On Mon, Mar 7, 2011 at 11:09 AM, Xavier Noria <fxn / hashref.com> wrote:
> On Mon, Mar 7, 2011 at 11:48 AM, New C. <coding25 / yahoo.com> wrote:
>
>> I have a got a few folders which may have same files under different
>> names. Is there any way I can find which these files are using ruby ?
>> ...
>> I wondering if there is some sort of diff module that can do this.
>
> There's File.compare.
>
> Depending on how many comparisons you're going to do, it might be a
> good idea to precompute checksums and compare the checksums.
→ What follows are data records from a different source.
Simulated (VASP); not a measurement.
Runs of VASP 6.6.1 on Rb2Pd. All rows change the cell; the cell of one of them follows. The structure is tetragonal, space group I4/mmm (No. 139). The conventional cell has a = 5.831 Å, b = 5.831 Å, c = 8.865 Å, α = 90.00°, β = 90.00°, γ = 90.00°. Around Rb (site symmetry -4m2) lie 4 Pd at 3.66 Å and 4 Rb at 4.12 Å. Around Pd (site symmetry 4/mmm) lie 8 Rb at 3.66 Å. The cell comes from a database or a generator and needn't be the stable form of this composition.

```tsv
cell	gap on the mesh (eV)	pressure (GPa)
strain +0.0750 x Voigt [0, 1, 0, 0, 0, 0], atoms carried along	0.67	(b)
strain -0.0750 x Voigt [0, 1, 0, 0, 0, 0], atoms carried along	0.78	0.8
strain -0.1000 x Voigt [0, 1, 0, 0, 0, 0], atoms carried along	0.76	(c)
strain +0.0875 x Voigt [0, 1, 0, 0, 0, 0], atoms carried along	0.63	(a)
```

I'm interested in any (Ruby) solutions (actual or ideas) for this, as
I have needed to do it in the past, and want to do something similar
in the very near future.

For comparing directories where the file names might have changed what
I've done in the past is to first match on file name, then for the
unmatching files in each directory see if there are any matches on
file size, and for those matches either make a direct File.compare (if
only two files match on a size) or compute checksums and use those to
exclude definitely unmatching files, and then use File.compare on what
(if anything) remains matching for that file size and checksum.

I assume something similar would work for finding duplicates in
general, not just comparing directories? (If there are likely to be
many matches on file size, then presumably one might as well compute
checksums for all files?)